The company’s product and services portfolio is organised into four separate groups or, as OVH calls them, “universes”.

Its IaaS offerings are in the OVHSpirit group, while OVHStack is its OpenStack-based platform-as-a-service proposition. OVHenterprise is where customers can access service and support for their cloud migration projects and hybrid cloud deployments, and OVHmarket is focused on helping SMEs and startups access web hosting, Microsoft online productivity tools and domain names.

“On top of that, we have also developed programmes to help our customers access other solutions from partnerships when they need assistance or system integrations,” says Paulin.

Some of these are go-to-market channel partnerships, but the firm also has 50 or so technology tie-ups in place, including VMware, Intel, IBM and Cisco, to name but a few.

“Our positioning is to try to give all the tools to customers by ourselves or by our partners and not to trap them in a ‘golden jail’ they cannot escape from or move their data out of,” he says.

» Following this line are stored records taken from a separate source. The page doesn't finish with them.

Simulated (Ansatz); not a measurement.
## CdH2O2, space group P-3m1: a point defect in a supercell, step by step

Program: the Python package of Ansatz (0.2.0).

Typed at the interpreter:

It will be interesting to see how, on Paulin’s watch, OVH’s efforts to stand out from the public cloud crowd pan out in the years to come, but he has high hopes for how its efforts will be received by the C-suite.

“We would really like to be perceived as one of the leaders of the community of cloud and IT players because of our innovation, but also through accessibility and the openness of the cloud,” he says.

“We know our customers do not want to be trapped long-term with one solution and want to have the choice to migrate or change, if they wish. So we would like to be perceived as innovative, and the promoter of the openness of the cloud.”